Friday, June 21, 2024

China’s president vows to step up war planning, urges army combat improvement

Chinese President Xi Jinping has called on the People’s Liberation Army (PLA) to improve its combat readiness in order to be able to “win any war”. He made the remarks after meeting with the military command responsible for operations in the Taiwan Strait.

Speaking to soldiers at the PLA’s Eastern Theater Command headquarters in Nanjing on Thursday, Xi hailed their “significant contributions” in safeguarding China’s sovereignty and urged for “vigilance against potential dangers.”

“It is imperative for us to deepen planning on war and combat, upgrade the joint system of theater commands, focus on actual combat training and improve our ability to win any war,” the president said following an inspection of the command headquarters.

The Eastern Theater Command is largely focused on the East China Sea and the Taiwan Strait, and would be tasked with conducting major operations against Taipei in the event of a hot conflict.

Over the last year, the command has carried out several rounds of live-fire drills in the waters and airspace around Taiwan, including a three-day exercise in April after Taiwanese leader Tsai Ing-wen met with senior US officials. Last August also saw unprecedented wargames, including drills for a full blockade of the island, in retaliation for a meeting with then-US House Speaker Nancy Pelosi.

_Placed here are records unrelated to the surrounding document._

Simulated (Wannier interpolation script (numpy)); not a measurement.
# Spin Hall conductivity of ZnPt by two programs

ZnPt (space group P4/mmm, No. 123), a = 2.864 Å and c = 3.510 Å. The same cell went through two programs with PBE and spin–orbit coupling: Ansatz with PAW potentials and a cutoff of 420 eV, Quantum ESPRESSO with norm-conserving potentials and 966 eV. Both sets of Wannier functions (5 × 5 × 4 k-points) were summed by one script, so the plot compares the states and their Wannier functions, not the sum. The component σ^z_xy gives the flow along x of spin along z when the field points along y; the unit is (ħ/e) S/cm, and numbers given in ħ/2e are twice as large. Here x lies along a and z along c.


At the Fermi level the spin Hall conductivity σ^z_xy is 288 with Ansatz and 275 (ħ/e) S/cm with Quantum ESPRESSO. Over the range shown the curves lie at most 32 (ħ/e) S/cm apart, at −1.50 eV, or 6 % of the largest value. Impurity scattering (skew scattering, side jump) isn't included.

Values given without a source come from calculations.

Xi went on to warn that the world had entered a “new period of turmoil and change,” stressing that China must improve its military readiness as its security situation is “increasingly unstable and uncertain.” Though he did not cite any country by name, Beijing has repeatedly denounced the US military presence in the Asia-Pacific, including regular “freedom of navigation” transits through the Taiwan Strait by American warships.

Under its One-China policy, Beijing considers Taiwan to be part of its sovereign territory, maintaining that it strives for peaceful reunification, while refusing to renounce the right to use force if necessary.

Though Taipei has never formally declared its independence and Washington does not recognize Taiwan as an independent state, the US regularly holds high-level meetings with Taiwanese officials and has approved billions of dollars in arms sales in recent years, triggering Beijing’s ire.